MUMBAI/SINGAPORE (Reuters) – India’s Tata Motors has agreed to inject “tens of millions” of pounds into Jaguar Land Rover to prevent an immediate cash flow crisis, the Financial Times reported on Monday.
The move by Tata, which bought the luxury carmaker earlier this year for $2.3 billion (1.5 billion pounds) from Ford, comes on top of “hundreds of millions” of working capital it has provided to the British firm, the paper said citing sources close to Tata.
Tata Motors, reached by Reuters in Mumbai, had no comment on the report, but analysts said pumping money into Jaguar Land Rover would strain Tata Motors’ finances.
Car makers around the globe have been hit by a collapse in demand as the economic slowdown spreads and access to credit is choked off by the financial crisis.
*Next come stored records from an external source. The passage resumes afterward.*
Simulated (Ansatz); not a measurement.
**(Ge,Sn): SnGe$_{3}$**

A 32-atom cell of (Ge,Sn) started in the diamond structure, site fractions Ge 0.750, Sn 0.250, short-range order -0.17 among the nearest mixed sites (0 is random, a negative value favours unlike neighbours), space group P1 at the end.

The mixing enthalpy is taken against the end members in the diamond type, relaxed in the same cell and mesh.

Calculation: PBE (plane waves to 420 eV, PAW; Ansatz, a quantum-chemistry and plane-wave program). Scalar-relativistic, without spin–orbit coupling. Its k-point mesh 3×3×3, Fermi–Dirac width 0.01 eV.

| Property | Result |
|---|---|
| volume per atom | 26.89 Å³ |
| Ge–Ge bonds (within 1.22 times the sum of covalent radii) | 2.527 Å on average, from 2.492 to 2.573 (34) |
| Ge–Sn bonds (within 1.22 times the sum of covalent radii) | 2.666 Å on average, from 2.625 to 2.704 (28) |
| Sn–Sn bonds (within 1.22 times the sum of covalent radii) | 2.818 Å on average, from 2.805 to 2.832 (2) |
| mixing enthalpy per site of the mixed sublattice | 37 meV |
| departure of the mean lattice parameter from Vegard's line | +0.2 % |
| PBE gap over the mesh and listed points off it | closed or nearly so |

The Times newspaper reported on Monday that the prospect of British government assistance to help keep Jaguar Land Rover afloat had helped the company’s owners to secure last-minute funding from the banks.
It quoted senior figures in the British civil service as saying that British Prime Minister Gordon Brown, Chancellor (finance minister) Alastair Darling and Business Secretary Peter Mandelson had agreed that assistance for Jaguar would be necessary to prevent its collapse.
A spokesman for Britain’s Department for Business, Enterprise and Regulatory Reform told Reuters: “The government stands ready to help companies in the current difficult economic circumstances but does not have an open cheque book.
“The government has been in regular contact with Tata over Jaguar.”
Last week Mandelson confirmed that he had held talks with Jaguar Land Rover, which he said was under “particular strain”.
Brown said on Friday the government wanted to help the car industry through the economic downturn but the main responsibility lies with the carmakers’ owners.
Trades unions have called on the government to step in to save an industry employing tens of thousands directly and indirectly through suppliers.
The United States last week announced a $17.4 billion loan package to rescue its stricken auto makers.
The Canadian government put up an additional $3.3 billion in emergency loans a day later.
Analysts said any injection of funds by the top Indian vehicle maker would strain its finances. Tata Motors has already struggled to pay off a $3 billion bridge loan it had taken to fund the Jaguar and Land Rover brands.
“Debt funding is not a good option as it has to service that debt and it already has a high debt to equity ratio,” said India Infoline’s auto analyst Jatin Chawla.
Funding options for the company include leveraging the loans it has given to dealers and buyers and also using the group’s assets to raise finance, analysts said.
Earlier this month Standards & Poor’s lowered the company’s corporate credit rating to BB- from BB and placed it on credit watch with negative implications.
Tata Motors is raising about $540 million through term deposits, which analysts expect would also be used to repay the loan. Last October the company’s founders had to come to the rescue of an $850 million rights equity issue which was inadequately subscribed by shareholders.
However, shares in Tata Motors were trading up 4.7 percent on expectations that falling interest rates could boost demand for its vehicles and also on hopes that the UK government would provide assistance to Jaguar Land Rover.
Tata Motors, which has a market value of about $1.5 billion, has dropped 74 percent so far this year while the main index is down more than half.